Health, safety and environmental management is increasingly at the top of the corporate agenda. With many companies putting the environment and safety at the heart of their corporate social responsibility policy, the consequences of falling foul of the law are becoming all the more significant, not just in terms of financial liabilities but, more importantly, in relation to brand reputation. While consistency of approach to sentencing remains a problem for everyone who practices in the field of health and safety, the courts are increasingly imposing penalties for offences in this area. Environmental penalties are also on the increase and a convergence of approach is beginning to develop in the principles of sentencing for health, safety and environmental offences. There are two recent developments that anyone concerned with the management, governance or brand protection of a company should be aware of. This article looks at Sentencing Guidelines Council (SGC) guidelines (the Guidelines) on corporate manslaughter, and health and safety offences causing death, specifically in relation to the Court of Appeal decision in the Environment Agency prosecution, R v Thames Water Utilities Ltd [2010].

SGC guidance

On 9 February 2010 the SGC issued its long-awaited guidelines. The mooted proposal of linking fines to turnover was not adopted. The first point to note is that the Guidelines only apply to the sentencing of organisations and do not cover individuals. The second, more significant, point is that the Guidelines apply retrospectively and will affect organisations sentenced after 15 February 2010, even if the offence for which they are sentenced was committed before the Guidelines took effect.

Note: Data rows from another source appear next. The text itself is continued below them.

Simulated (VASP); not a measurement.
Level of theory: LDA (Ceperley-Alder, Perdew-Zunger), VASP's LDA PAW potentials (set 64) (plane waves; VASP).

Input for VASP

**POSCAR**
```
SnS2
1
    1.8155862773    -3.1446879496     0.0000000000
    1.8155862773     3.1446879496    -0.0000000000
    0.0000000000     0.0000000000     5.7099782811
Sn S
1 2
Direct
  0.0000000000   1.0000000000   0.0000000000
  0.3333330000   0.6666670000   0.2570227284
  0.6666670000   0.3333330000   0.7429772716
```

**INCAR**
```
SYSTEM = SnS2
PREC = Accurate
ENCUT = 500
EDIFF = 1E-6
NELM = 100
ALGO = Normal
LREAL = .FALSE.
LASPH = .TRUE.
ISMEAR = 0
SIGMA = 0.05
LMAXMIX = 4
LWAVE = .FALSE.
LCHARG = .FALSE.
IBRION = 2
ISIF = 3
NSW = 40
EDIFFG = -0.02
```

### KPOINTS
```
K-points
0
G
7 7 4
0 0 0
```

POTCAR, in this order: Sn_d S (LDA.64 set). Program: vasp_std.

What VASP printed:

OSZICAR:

The Guidelines set out the factors likely to affect seriousness, and what will be considered aggravating and mitigating features of the offence. They recommend that the seriousness of the offence should ordinarily be assessed by asking the following questions.

How foreseeable was serious injury?

The more foreseeable the injury, the more serious the offence will be.

How far short of the applicable standard did the defendant fall?

This looks at the risk gap. The further below the requisite standard, the more serious the offence will be. Prosecuting authorities are increasingly referring to Heath and Safety Executive (HSE) guidance, and industry-specific publications, in demonstrating how far short of the required standard defendants have fallen.

How common is this kind of breach in this organisation?

If it was an isolated incident, the offence would be less serious than if it was indicative of a systemic failing or widespread non-compliance. It is, in effect, an invitation to the sentencing court to look at the health and safety culture of an organisation.

How far up the organisation does the breach go?

Usually, the higher up the organisation that responsibility for the breach goes, the more serious the offence will be. However, it would be wrong for companies to drive down health and safety management to a lower level. Companies should ensure that there are proper governance systems in place so that health and safety is given appropriate priority and resources, and that there is buy-in from those at the highest level of the organisation.

Aggravating features

The following factors will constitute aggravating features and will lead to a more substantial penalty being imposed:

  1. The occurrence of more than one death or grave personal injury.
  2. Failure to heed warnings or advice, whether from officials of organisations, such as the HSE, or by employees (especially health and safety representatives) or other persons, or to respond appropriately to near misses arising in similar circumstances.
  3. Cost cutting at the expense of safety.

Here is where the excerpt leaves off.